Power Plate Fitness Equipment in Spas and Clubs. Hype or Hot?
By Susie Ellis
During my vacation I got to spend a bit more time at the gym and decided to try out a new piece of equipment they just added – the Power Plate!
I have seen the Power Plate at many trade shows recently and in several gyms in Europe. I have also read that celebrities like Madonna, Sting, and several professional sports teams were using it with great enthusiasm. I have to admit I was a bit dubious when I first started seeing and reading about the Power Plate and its vibration technology. It reminded me of another piece of vibrating equipment I had witnessed many years ago when I first started my career in the spa industry. It was the mid-70’s at the Golden Door in California and, yes, there were vibrating belts in the gym. They were popular with the female guests – including the Gabor sisters who would spend what seemed like hours with the belt around their hips and thighs jiggling away while chatting or even reading a book. When vibrator belts went out of style due to unsubstantiated weight loss claims, it was certainly fine with me.
But positive talk about vibration surfaced again when mini-trampolines emerged onto the scene (often used in fitness classes) in the 1980’s and today we are hearing about the vibration technology of the Power Plate – or similar products with different names. Their story seems pretty compelling. Apparently this technology was developed by a Russian scientist for cosmonauts as whole-vibration training and was used to prevent muscles and bones from wasting away while in space. Later it was used by Russian ballet dances and their elite Olympic athletes with very positive results. Research showed that regular use can improve bone density.
For those who aren’t familiar with the Power Plate, there is a photo to the right. The device has a large plate that vibrates in a specific motion 30 to 50 times per second. The idea is that the vibration forces muscle contractions – kind of like dynamic tension exercise. Your body feels the instability and strives to stabilize by tensing the muscles. It takes very little concentration on your part and is in actuality a fairly pleasant sensation. You are supposed to spend between 10 and 30 minutes on the equipment, alternating between various exercise positions and resting in between.

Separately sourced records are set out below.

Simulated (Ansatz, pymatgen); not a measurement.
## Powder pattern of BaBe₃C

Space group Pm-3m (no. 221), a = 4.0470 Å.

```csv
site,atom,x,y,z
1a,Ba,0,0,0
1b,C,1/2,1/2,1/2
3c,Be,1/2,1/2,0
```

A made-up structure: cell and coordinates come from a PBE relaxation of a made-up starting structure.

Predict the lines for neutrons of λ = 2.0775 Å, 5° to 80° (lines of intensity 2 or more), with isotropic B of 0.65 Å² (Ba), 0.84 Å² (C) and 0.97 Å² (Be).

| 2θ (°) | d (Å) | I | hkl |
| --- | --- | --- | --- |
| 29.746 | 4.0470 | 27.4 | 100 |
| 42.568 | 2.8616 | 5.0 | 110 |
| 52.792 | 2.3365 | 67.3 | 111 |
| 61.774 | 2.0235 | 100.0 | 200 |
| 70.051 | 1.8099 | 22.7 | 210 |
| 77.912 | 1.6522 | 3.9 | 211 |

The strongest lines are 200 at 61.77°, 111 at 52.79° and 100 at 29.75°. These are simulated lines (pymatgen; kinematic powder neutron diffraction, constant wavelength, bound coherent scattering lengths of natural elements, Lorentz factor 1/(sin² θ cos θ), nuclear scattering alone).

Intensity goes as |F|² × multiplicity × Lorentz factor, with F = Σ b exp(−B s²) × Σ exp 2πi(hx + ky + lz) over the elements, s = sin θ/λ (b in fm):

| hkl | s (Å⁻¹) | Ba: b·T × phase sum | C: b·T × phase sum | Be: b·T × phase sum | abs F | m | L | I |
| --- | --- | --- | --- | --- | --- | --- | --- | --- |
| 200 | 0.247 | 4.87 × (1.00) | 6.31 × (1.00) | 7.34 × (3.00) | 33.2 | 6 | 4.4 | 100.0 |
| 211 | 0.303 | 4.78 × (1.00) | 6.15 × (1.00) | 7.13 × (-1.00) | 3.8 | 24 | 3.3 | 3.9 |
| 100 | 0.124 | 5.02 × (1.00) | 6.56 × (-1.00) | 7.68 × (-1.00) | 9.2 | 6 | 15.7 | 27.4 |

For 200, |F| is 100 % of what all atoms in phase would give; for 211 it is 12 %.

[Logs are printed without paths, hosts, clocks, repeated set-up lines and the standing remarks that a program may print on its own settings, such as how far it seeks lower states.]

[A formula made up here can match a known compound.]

So I decided to ask for a session with Stephanie, a personal trainer and the gym’s director, who had fortunately just taken a very thorough training program. She was able to demonstrate a myriad of exercises, explain some of the science, and help me do a short workout.
I have to say that I was impressed. Not only did I learn about the vast amount of muscle groups that can be worked through the exercises, but I have to admit that I was actually tired at the end of the few minutes of my vibration workout. During one exercise – push-ups with my feet on the floor and arms on the plate to work the arms and chest – I was positively convinced that this was doing much more than my regular push-ups do for me.
We will of course all learn more as time goes on….but if I had to predict whether this Power Plate equipment is here to stay, I would have to say yes. Not as a substitute, but as an addition to a well rounded exercise program that includes strength, flexibility, and cardiovascular endurance. I think that the aging baby boomer concerned about bone density will want to add this to their exercise routine.